Can you spot the difference? Can you tell which professional needs six layers of management and bosses in order to do anything useful, and which one IS the boss?
The Conundrum of Entry Level Efficiencers
The programming world of tomorrow is one in which we, as software developers, stop being the least important people in the software development industry. In my book, and in general, I propose a future in which efficiencer firms, structured like law firms, consist of efficiencers (professional automaters) who call the shots and delegate things like project management (status reporting and schedule coordinating) to subordinates, instead of superiors.
That has resonated with a lot of people. People like the vision in general, but it leaves a lot of folks wondering about the question that is the subject of this post.
What does entry-level efficiencer-hood look like?
The Efficiencer Career Plan in the Short to Medium Term
I won't bury the lede any further. I'll answer the reader question here, in this section. What will follow for probably thousands of words after that is an explanation and the pot-stirring controversy that I mentioned. You'll see why I need to explain further after reading the efficiencer career path.
- Skip a CS program, because that's not worth the investment anymore.
- Do whatever is necessary to get yourself an entry-level programming job (Boot camp, lateral transition, self-taught, whatever),
- Spend 2-4 years as a corporate programmer in a few jobs, where you get paid to learn programming. This is kind of like a doctor's residency: you're an actual programmer in the wild, but also a student.
- Quit your job and become an actual efficiencer because 2-4 years is plenty of time to become as good at the general skill of "programming" as anyone needs to be. After your employed residency, you should start to focus on your particular specialty and on growing your brand/career/business.
Alright, deep breaths. To channel emperor Palpatine, "I can feel your anger. It makes you stronger, gives you focus."
How can I possibly make this claim? 2-4 years of programming is barely enough not to make a mess, let alone to perfect this elusive craft. Am I out of my mind? Or maybe just an idiot?
An Interlude of Preemptive Defense
If you're a regular reader or someone who knows me, feel free to skip this section. If you're a new reader, I'll offer a bit of detail about my background.
Am I just an idiot, suffering from Dunning Kruger? Sure, for argument's sake, I'll identify as an idiot. But I'll push back a touch on Dunning Kruger. Here are some salient facts about me.
The Import (or Lack Thereof) of My Background
While I may be an idiot, I'm an idiot that is very, very clearly on the long side of the 2-4 years I'm talking about. So if you find yourself offended by the time and education I'm saying that you're wasting, think of how much more my own realization about this stuff offended me.
- The degrees were great, but I earned them a long time ago and the landscape has changed.

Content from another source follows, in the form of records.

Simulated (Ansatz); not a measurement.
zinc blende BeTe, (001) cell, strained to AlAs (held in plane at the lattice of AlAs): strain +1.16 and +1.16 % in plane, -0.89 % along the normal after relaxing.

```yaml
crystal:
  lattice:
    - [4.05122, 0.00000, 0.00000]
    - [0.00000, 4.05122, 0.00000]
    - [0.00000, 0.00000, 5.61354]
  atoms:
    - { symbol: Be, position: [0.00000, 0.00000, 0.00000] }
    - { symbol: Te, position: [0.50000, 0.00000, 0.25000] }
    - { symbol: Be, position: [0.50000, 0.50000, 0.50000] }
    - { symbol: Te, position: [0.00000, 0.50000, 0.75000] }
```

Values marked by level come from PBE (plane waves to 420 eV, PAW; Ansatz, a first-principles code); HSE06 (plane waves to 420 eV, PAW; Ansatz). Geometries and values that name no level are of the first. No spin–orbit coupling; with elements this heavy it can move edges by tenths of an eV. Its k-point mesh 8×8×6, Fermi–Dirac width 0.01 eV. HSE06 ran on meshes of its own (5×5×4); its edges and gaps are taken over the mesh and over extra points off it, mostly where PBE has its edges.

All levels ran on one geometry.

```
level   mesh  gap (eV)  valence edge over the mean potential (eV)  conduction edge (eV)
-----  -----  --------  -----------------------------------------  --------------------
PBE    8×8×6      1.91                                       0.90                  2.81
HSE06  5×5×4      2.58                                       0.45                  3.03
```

- My income has way more than doubled since I stopped working as a salaried programmer.
- I've found that teaching generalist programming is far more valuable than doing it.
- I turned down the job offered to me for acing the R-Tree interview in favor of something better.
- I quit the company for whom I wrote that directed, acyclic graph implementation, and they shuttered the whole product line (and went bankrupt) shortly after.
- These days, I have a pretty great lifestyle and a ton of autonomy.
I mention all of this only to demonstrate that I come neither from a position of sour grapes nor from one of armchair quarterback. I've lived the diminishing returns of the non-efficiencer path. But forget about me. Let's talk about Jill, instead.
Programming Skills Don't Matter to Your Pay
To bolster my hypothesis about diminishing marginal returns on programmer skill, let's consider a hypothetical programmer named Jill. Jill is a rock star. She's such a 10x programmer that she works at Google and makes the entire Google staff of 10x programmers look like 0.1x programmers.
I suppose this makes Jill a 1000x programmer. Yep, she's that good. She got tired of how clunky the git command line was, so she taught herself Mandarin and wrote a Linux shell in assembly language from scratch where every git command-arguments permutation was a single character. Jill learned every line from every episode of Star Trek and every Star Wars movie before she ever watched any of them. She IS the most interesting programming ninja in the world. And she works at Google.
Do you know what she does at Google? Well, she single-handedly keeps them ahead of all comers in web search speed. Her grasp of CS fundamentals, cache invalidation, asynchronous programming, distributed systems, and other things that make mortals shake in their boots ensures that nobody will ever gain a nanosecond on her in scaled search.
Do you know what this is worth to Google - an ace in the hole that ensures no fast follower will ever drink their search milkshake? Billions.
Do you know what they pay Jill to keep her on staff? Probably $200K per year.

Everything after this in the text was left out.